Specialists/collaborators reviews

Warthur
With the opening title track regaling us with an anecdote about falling ill with the flu as a child, it's no surprise that Porcupine Tree's Lightbulb Sun has a rather doped-out, feverish tone to it. With gorgeous vocal harmonies on psychedelic progressive pop gems like Shesmovedon and extended ambient space rock workouts like Russia On Ice, the album refines and develops the approach of Stupid Dream, whilst at the same time some of Steven Wilson's guitar work begins to lean in a harsh, buzzing heavy metal direction prefiguring the band's radical transformation on In Absentia. If you liked Stupid Dream, this is the second half of that sandwich.
Unitron
Adorned with a solemn textless album cover, Porcupine Tree's Lightbulb Sun is one of the best alternative rock albums out there. It's an album that exudes depressive as well as bittersweet melodies and instrumentation, and has enough metal to give it an aggressive edge when needed. By this time, Porcupine Tree had just about completely discarded the wonky psychedelic rock of their first few albums and made a smooth transition into the alternative rock/metal sound they're known for today.

Comparisons to bands like Pink Floyd, Live, and Toad the Wet Sprocket would be fair, but the band does really have their own unique sound here. There are spacey remnants of their early albums, but they have now taken form as an atmospheric backdrop to a depressive yet bittersweet alternative rock sound, which really benefits the mood of the album. "Shesmovedon" is a perfect example of this, as the song switches from a melancholic plod to harmonious melody during the chorus. The epic track "Russia on Ice" lands mostly on the depressive end, but builds up to a colossal metal thrashing at the end with a spacey orchestral backdrop. I must give a mention to Chris Maitland's drumming at the end of this track, which is just through the roof. Why he's so overlooked when talking about greatest rock/metal drummers, I'll never understand.

Lightbulb Sun is a good album to listen to in whole, as the lengthy-titled "Last Chance to Evacuate Planet Earth Before It is Recycled" doesn't really stand on it's own very well. However, it works when in context with the entire album. As far as highlights go, excluding the ones previously mentioned, the dreary piano ballad "How is Your Life Today?" is certainly one. The fun snarky poke at the music industry "Four Chords that Made a Million" is as well, and is probably the only moment on the album that's not layered with feelings of loneliness and depression. The bass-heavy "Hatesong" and the nice heavy/serene contrast of the title cut are among my favorites as well.

With most of Porcupine Tree's output, you know what you're getting on the lyricism front. Most of the lyricism is made up of sadness, depression, loneliness, hate, drugs, and various other melancholy themes. The aforementioned "Four Chords that Made a Million" is the only song on the more lighthearted end, and provides some nice variation to an otherwise dreary album. Of course, when one shares the feelings expressed on albums like these, nothing hits harder in my experience.

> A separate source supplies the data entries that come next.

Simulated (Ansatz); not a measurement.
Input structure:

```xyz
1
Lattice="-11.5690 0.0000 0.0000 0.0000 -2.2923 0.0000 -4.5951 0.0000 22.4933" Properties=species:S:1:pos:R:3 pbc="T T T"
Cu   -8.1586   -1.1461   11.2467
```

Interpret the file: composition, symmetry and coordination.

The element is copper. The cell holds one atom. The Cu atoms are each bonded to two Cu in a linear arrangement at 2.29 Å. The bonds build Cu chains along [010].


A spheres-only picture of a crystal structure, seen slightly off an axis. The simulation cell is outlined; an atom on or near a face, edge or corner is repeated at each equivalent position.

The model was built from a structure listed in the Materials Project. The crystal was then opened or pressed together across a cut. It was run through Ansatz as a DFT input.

On Lightbulb Sun, Porcupine Tree really focused their sound, and knew when and where to incorporate the different elements of their music. While I really like several of the band's albums, I think this is easily their most consistent and one that really resonates with me. One of my favorite albums, and an essential listen if you're looking for some melancholic alternative rock with a bit of a heavy edge. Hope you found this review helpful, feel free to comment!
aglasshouse
It's quite easy for anyone to say that PORCUPINE TREE's 2000 progressive rock album is not as good as say masterpieces like In Absentia or Fear of a Blank Planet. Although I think that they are drastically different in terms of sound, that does not mean that they're better or worse than eachother. In fact, I think all three of said albums are fantastic for what they are, though perhaps I find myself liking this release more.

I've said it a million times and I'll say it again. Progressive metal is not my thing. I enjoy only a handful of bands with said sound, such as VOIVOD, but sadly PORCUPINE TREE (although being my friends' favorite band of all time) is not a band that I like very much. Don't get me wrong, their sound is excellent for what it is. But I never got into albums like Fear of a Blank Planet, although I did find myself enjoying Deadwing (probably because it was more alternative-oriented). However, Lightbulb Sun is perhaps my favorite release by the band.

Perhaps this album is stuck in limbo of progressive rock and alternative rock, but I find myself thinking more along the lines or progressive. This did after all precede the release of Stupid Dream, an experimental concept album released a year earlier, so they wouldn't be going back to metal for a time.

The album starts off with the interesting title track, 'Lightbulb Sun', which combines elements of acoustic and metal, perhaps more of the former overall. The song is probably my top highlight of the album. 'How's Your Life Today?' bridges 'Lightbulb Sun' and 'Four Chords that Made a Million' with a short but sweet piano piece. It's quite nice upon listening, not to mention relaxing. 'Four Chords' actually brings a Signify-type sound back into the picture, with lyrics speaking of the problems that recording companies put on bands like them. 'Last Chance to Evacuate...' is probably the most mediocre, sort of like an experiment in mocking PINK FLOYDs sound. It does not fit in well by any means. Same sort of goes for 'Where We Would Be', although I must concede that the PINK FLOYD influenced sound is not on that song. 'Russia on Ice' and 'Hatesong' is where the metal first comes back into entirety. 'Russia on Ice' is more dominated by slow acoustics, with the ending quarter of the epic being devoted to more metal (Same goes for 'Hatesong'). 'Feel So Low' is an extremely slow and relaxing closer, with no remnants of metal and keeps the sound of a soft love song throughout. Although the lyrics may seem a little cliche (a typical love song), it is extremely beautiful and just great to listen to.

I would totally recommend this to anyone seeking great progressive rock work by this band. Prog-fans seem to love it, and I sure do as well.

Go give it a listen.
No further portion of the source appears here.